A 37-year-old Danish man was being questioned by Norwegian police in custody Thursday, the chief suspect wanted for killing five people by bow-and-arrow in the country’s deadliest attack in a decade.
Police have so far refused to rule out terrorism and released no information about possible motive after the deadly attack in the south-eastern town of Kongsberg on Wednesday.
In details that remain sketchy, five people were killed and two injured in several locations in the town centre, shocking normally tranquil Norway where murder is rare.
The suspect is believed to have acted alone.
It was the deadliest attack in the Scandinavian country since far-right extremist Anders Behring Breivik killed 77 people in 2011. Since then, Norway has seen one other far-right attack, carried out by a self-proclaimed neo-Nazi who opened fire into a mosque.
After Wednesday’s attack, UN Secretary General Antonio Guterres said on Twitter he was “shocked and saddened by the tragic news coming from Norway.”
Police late Wednesday identified the suspect as a 37-year-old Danish citizen living in Kongsberg, a small town of around 25,000 inhabitants 80 kilometres (miles) west of Oslo.
“We decided to confirm this information because many rumours were circulating on social networks about the perpetrator of the attack, some (implicating) people who have no connection with these serious acts,” police said.
The suspect was questioned by investigators overnight and is due to go before a judge on Thursday or Friday for a custody hearing, his lawyer told AFP.
“He is explaining in detail and he is speaking and cooperating with the police,” the lawyer, Fredrik Neumann, told reporters earlier.
– ‘Running for their lives’ –
Norwegian television station TV2 said the suspect had confessed. The channel reported that the man converted to Islam and has a history of health problems, though authorities have not confirmed those reports.

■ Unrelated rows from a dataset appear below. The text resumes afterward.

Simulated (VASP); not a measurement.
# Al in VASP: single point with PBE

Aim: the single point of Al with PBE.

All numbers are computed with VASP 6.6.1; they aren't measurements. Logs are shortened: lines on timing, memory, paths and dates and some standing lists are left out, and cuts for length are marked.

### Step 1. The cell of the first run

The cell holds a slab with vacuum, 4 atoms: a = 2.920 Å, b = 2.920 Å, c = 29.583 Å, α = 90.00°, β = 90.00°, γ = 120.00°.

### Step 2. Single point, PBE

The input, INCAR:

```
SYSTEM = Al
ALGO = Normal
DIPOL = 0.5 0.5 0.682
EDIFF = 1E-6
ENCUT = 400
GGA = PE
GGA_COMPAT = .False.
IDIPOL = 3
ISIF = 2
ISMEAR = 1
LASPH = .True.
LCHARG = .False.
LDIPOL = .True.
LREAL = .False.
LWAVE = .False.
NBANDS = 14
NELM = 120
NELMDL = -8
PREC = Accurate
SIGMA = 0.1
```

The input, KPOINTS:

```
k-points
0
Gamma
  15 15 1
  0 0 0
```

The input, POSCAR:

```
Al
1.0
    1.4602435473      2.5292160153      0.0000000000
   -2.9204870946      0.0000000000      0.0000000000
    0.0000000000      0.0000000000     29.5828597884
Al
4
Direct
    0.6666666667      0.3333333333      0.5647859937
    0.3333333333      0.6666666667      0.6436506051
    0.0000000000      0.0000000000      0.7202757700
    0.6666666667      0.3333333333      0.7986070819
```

Police were to hold a press conference at 10:00 am (0800 GMT).
Many questions remained unanswered Thursday.
Police official Oyvind Aas said Wednesday that “given how events unfolded, it is natural to assess whether this is a terrorist attack” and stressed that “all possibilities were open”.
The victims have not yet been identified pubicly, but one of the wounded was an off-duty police officer who had been in a store, one of the places attacked.
Norwegian media also wondered why it took police more than a half-hour after the first reports of the attack to arrest the suspect.
Police were informed of the attack at 6:13 pm (1613 GMT) and the suspect was arrested at 6:47 pm.
A witness, identified only as Hansine, told TV2 she had heard a disturbance, then saw a woman take cover and “a man standing on the corner with arrows in a quiver on his shoulder and a bow in his hand”.
“Afterwards, I saw people running for their lives. One of them was a woman holding a child by the hand,” she said.
– Arrow stuck in wall –
Images in the media showed a black arrow sticking out of a wall and what looked like competition-grade arrows lying on the ground.
“These events shake us,” said Prime Minister Erna Solberg, who steps down Thursday, to be replaced by Jonas Gahr Store, whose Labour Party won recent parliamentary elections.
In Kongsberg, police blocked off the scene of the attack while urging the public to stay at home.
Norwegian police are not normally armed, but after the attack, the National Police Directorate ordered that officers be armed nationwide.
Norway’s intelligence service PST had been alerted, spokesman Martin Bernsen told AFP.
Norway rarely experiences such violence, but 10 years ago Anders Behring Breivik killed 77 people in the country’s worst massacre since World War II.
Breivik first set off a bomb in Oslo next to the building that housed the office of the prime minister, then went on a shooting spree at a summer camp for left-wing youth on the island of Utoya.
In August 2019, self-proclaimed neo-Nazi Philip Manshaus opened fire into a mosque on the outskirts of Oslo before being overpowered by worshippers, with no one seriously injured.
He earlier shot dead his step-sister, who had been adopted from China, in what prosecutors termed a “racist act”.
Several planned jihadist attacks have also been foiled by security services.